HUNDREDS of people have voiced their displeasure at a proposed resort near Apollo Bay, voting unanimously to ask the Colac Otway Shire to oppose the planning application.
Otway Forum, a local ratepayers association, convened Friday’s public meeting at the Apollo Bay Youth Club, which drew a crowd of between 200-300 people.
The meeting – attended by local, state and federal government representatives – was called in response to the shire receiving a planning application for a $70 million development on Barham River Road, which would create a resort with 180 hotel rooms, 82 villas, a wellness centre, a 25-metre swimming pool, bar and restaurants in its first stage.

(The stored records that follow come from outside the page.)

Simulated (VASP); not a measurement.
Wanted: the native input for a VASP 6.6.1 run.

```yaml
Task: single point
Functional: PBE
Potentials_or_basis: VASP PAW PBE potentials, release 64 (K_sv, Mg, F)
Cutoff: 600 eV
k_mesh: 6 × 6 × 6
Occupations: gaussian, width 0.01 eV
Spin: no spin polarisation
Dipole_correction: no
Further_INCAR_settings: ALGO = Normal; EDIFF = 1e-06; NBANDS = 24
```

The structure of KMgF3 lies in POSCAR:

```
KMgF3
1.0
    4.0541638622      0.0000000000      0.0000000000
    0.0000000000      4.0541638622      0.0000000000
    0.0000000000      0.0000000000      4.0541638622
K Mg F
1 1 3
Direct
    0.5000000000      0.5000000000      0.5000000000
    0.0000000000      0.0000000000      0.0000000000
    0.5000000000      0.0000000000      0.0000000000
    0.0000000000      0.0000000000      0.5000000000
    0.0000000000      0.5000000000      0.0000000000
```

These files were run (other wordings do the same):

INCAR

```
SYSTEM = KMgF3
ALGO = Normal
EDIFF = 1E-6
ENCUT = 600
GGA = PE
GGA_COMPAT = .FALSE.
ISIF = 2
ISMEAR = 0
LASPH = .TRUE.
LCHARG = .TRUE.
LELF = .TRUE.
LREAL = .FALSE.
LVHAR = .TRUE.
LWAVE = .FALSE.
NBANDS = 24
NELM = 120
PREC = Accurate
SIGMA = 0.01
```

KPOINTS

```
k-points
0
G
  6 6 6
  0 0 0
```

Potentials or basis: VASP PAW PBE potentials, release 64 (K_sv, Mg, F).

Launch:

Public reaction to the proposal has been almost entirely negative, and there was loud applause from the audience at several points as people spoke against the resort.
Remarks by Objectors Inc president Warrick Ballinger were perhaps the most popular, ending in a standing ovation.
“We need to ask: is this style of proposal the best possible solution? Because if it proceeds, the sheer overwhelming scale and size precludes all other options,” he said. “By suggesting that if the community lets this proposal slip through unchallenged, we can then come and play in the swimming pool or there will be a kickback of some sort to various community groups, the developer has seriously misjudged the value that we, as a community, place on our chosen home, lifestyle and the beautiful natural environment.”
Polwarth MP Richard Riordan observed there would continue to be pressure to improve facilities and accommodation for tourists, particularly from overseas.
“You can’t imagine it away, you can’t stop it,” he said.
“If there’s one good thing that can come out of this meeting, it’s working more strongly with the shire so it is very clear about what types of development this community is prepared to accept, and what types are out of the question.”
The shire has successfully asked Victorian Planning Minister Richard Wynne to call in the application, but Corangamite federal member Sarah Henderson believed the shire should have retained planning control and gone through the normal VCAT process, which would “give the community the maximum opportunity to have its say”.